Reading from the Device ID register causes the core controller to issue

a RDID {\tt 0x9f} command.  The bytes returned are first the manufacture

ID of the part ({\tt 0x01} for this part), followed by the device ID

({\tt 0x0215} for this part), followed by the number of extended bytes that

may be read ({\tt 0x4D} for this part).  This controller provides no means

of reading these extended bytes.  (See Tab.~\ref{tbl:idbits})
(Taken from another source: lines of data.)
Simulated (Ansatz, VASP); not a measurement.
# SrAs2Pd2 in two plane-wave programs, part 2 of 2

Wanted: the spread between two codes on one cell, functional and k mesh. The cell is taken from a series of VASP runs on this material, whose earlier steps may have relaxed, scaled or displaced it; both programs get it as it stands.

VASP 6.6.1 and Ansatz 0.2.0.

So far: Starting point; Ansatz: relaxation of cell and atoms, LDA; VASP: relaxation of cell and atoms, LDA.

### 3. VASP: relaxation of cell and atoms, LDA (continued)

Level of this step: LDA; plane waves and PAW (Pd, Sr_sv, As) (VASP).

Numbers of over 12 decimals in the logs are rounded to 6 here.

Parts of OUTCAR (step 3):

\begin{table}[htbp]\begin{center}

\begin{bitlist}

0--31 & R & Always reads {\tt 0x0102154d}.\\\hline

\end{bitlist}

\caption{Read ID bit definitions}\label{tbl:idbits}

\end{center}\end{table}

\chapter{Wishbone Datasheet}\label{chap:wishbone}

Tbl.~\ref{tbl:wishbone} is required by the wishbone specification, and so

it is included here.

\begin{table}[htbp]

\begin{center}

\begin{wishboneds}

Revision level of wishbone & WB B4 spec \\\hline

Type of interface & Slave, (Pipelind) Read/Write \\\hline

Port size & 32--bit \\\hline

Port granularity & 32--bit \\\hline

Maximum Operand Size & 32--bit \\\hline

Data transfer ordering & Little Endian \\\hline

Clock constraints & Must be 100~MHz or slower (QSPI)\\\cline{2-2}

                & Must be 200~MHz or slower (EQSPI)\\\hline

Signal Names & \begin{tabular}{ll}

                Signal Name & Wishbone Equivalent \\\hline

                {\tt i\_clk\_100mhz} & {\tt CLK\_I} { (QSPI)} \\

                {\tt i\_clk\_200mhz} & {\tt CLK\_I} { (EQSPI)}\\

                {\tt i\_wb\_cyc} & {\tt CYC\_I} \\

                {\tt i\_wb\_ctrl\_stb} & {\tt STB\_I} \\

                {\tt i\_wb\_data\_stb} & {\tt STB\_I} \\

                {\tt i\_wb\_we} & {\tt WE\_I} \\

                {\tt i\_wb\_addr} & {\tt ADR\_I} \\

                {\tt i\_wb\_data} & {\tt DAT\_I} \\

                {\tt o\_wb\_ack} & {\tt ACK\_O} \\

                {\tt o\_wb\_stall} & {\tt STALL\_O} \\

                {\tt o\_wb\_data} & {\tt DAT\_O}

                \end{tabular}\\\hline

\end{wishboneds}

\caption{Wishbone Datasheet for the (E)QSPI Flash controller}\label{tbl:wishbone}

\end{center}\end{table}

The EQSPI flash controller has a further simplified wishbone usage: the strobe

lines, whether {\tt i\_wb\_ctrl\_stb} or {\tt i\_wb\_data\_stb}, must be

guaranteed low any time {\tt i\_wb\_cyc} is low.  This simplifies transaction

processing internal to the controller, and is part of the method of getting the

controller running at 200~MHz.

\section{EQSPI Controller}

\subsection{EREG Register}

\subsection{Status Register}

\subsection{Non--Volatile Configuration Register}

\subsection{Volatile Configuration Register}

\subsection{Extended Volatile Configuration Register}

\subsection{Sector Lock Register}

\subsection{Flag Status Register}

\subsection{Identification memory}

\subsection{One--Time Programmable Memory}

\chapter{Clocks}\label{chap:clocks}

The QSPI core is based upon the Basys--3 design.  The Basys--3 development board

contains one external 100~MHz clock.  This clock is divided by two to create

the 50~MHz clock used to drive the device.   According to the data sheet,

it should be possible to run this core at up to 160~MHz, however I have not

tested it at such speeds.  See Table.~\ref{tbl:qspi-clocks}.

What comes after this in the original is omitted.